UK: SELLING POINTS - BRANDED BY NUMBER. - As intangible assets become more important as the measure of a company's worth, brand valuation techniques have spread. But how reliable are such assessments? asks Alan Mitchell.

Last Updated: 31 Aug 2010

As intangible assets become more important as the measure of a company's worth, brand valuation techniques have spread. But how reliable are such assessments? asks Alan Mitchell.

Brand beauty may be in eye of the beholder - but every business leader accepts that nowadays the values placed on brands are increasingly equated to company value. Therefore brand assessment is an exercise attracting growing attention. The latest judgment, from Interbrand, declares that McDonald's has toppled Coca-Cola from pole position as the world's greatest brand. But the value of such a proclamation is questionable, expecially as Coke's sales and profits are twice those of the burger chain.

Most brand valuation techniques work on the simple and uncontroversial assumption that a brand is an asset which, if it were hired out, could generate a royalty for the licence-holder. The size of that royalty would reflect the value of its income, and the value of the brand would reflect the size of that royalty discounted over a future period. Some surveys, like Interbrand's, go further. To judge the security of that future revenue stream, they score brands on a series of tests such as international scope and trade mark protection.

Many similar techniques combine hard measures such as sales and margins with softer indicators of brand health such as brand awareness. It's then a matter of judgment as to how many indicators you choose to measure and what relative weights to give them. And to attract attention, they have to be crunched into a single brand value number. In Interbrand's The World's Greatest Brands, the composite score is made up of four measures: weight (dominance), length (stretch), breadth of franchise in terms of age spread (consumer type), and finally depth (degree of customer commitment to the brand).

There are four problems here. First, if you believe what is coming out of some business schools, the brand value issue is a red herring. It is customer equity, not brand equity that you ought to be focusing on, argues Robert Blattberg, professor of retailing at North-west University's Kellogg Graduate School. 'Brands don't create wealth.

Customers do.' Second, it is very difficult to rigorously apply existing techniques to umbrella brands or corporate brands, where the brand and the total company are virtually indistinguishable.

Third, the subjectivity inherent in assessing brands makes people feel uneasy. McDonald's is greater than Coke because it is an experience and not just a product, according to The World's Greatest Brands. Strangely, Harrods ranks higher than Virgin in terms of stretch even though Virgin has successfully entered countless new markets at home and abroad, while Harrods hardly sells outside of Britain. But the book argues that Harrods is potentially one of the most licensable brands in the world. Yet surely potential and actual shouldn't be conflated like that?

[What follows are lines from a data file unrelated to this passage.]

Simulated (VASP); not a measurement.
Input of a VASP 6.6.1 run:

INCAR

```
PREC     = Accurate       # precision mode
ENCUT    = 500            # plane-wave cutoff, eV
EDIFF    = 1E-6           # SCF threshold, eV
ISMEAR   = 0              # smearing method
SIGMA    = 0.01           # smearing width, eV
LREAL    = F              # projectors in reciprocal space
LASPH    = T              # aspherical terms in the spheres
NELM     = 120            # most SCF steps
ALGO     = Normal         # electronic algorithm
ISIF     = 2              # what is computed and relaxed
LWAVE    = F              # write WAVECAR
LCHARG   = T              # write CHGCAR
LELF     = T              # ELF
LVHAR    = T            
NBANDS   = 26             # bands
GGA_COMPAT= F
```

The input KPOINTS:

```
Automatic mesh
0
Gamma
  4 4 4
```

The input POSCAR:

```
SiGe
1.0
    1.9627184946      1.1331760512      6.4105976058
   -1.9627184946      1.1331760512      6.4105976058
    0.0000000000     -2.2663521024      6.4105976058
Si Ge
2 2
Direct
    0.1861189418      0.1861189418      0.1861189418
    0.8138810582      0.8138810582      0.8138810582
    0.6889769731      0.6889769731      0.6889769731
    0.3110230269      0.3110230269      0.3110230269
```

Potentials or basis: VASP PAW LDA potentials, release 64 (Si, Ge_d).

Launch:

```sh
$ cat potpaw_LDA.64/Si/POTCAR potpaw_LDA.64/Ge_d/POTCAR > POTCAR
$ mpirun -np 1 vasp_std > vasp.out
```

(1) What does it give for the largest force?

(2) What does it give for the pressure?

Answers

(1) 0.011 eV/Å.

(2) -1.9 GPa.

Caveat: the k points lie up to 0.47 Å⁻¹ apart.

And finally, as professor Tim Ambler of the London Business School argues, there's a big difference between brand valuation and brand evaluation.

You may have to evaluate what a brand is worth when pricing an acquisition or a disposal but reducing such a multi-dimensional beast to a single number 'destroys more information than it reveals'.

The key is not an absolute number but the trend, says Susan Murray, international director of marketing at international spirits firm IDV. 'The question is are we building or eroding our brand assets?' she asks. IDV has developed its own colour-coded brand evaluation grids in order to track these trends.

But Murray's pretty charts don't help the bean counters in the search for that single brand value number. And in a world where intangible assets are outstripping tangible ones as the source of a company's overall value, finding a way to measure their value is becoming urgent. Barring unforeseen accidents, by this time next year UK companies will be required to put brands on their balance sheets.

Balance sheets with brands included will mean that corporate egos and share price shenanigans come into play. Even so, putting a brand's values in a financial report does at least bring the whole issue into the public domain, says Hamish Pringle of K Advertising and chairman of the Institute of Practitioners in Advertising Effectiveness Committee.

With shareholder value increasingly dependent on the 'beauty' of a company's brands, it is a safe bet that someone, somehow, somewhere will come up with a better way of measuring it before too long.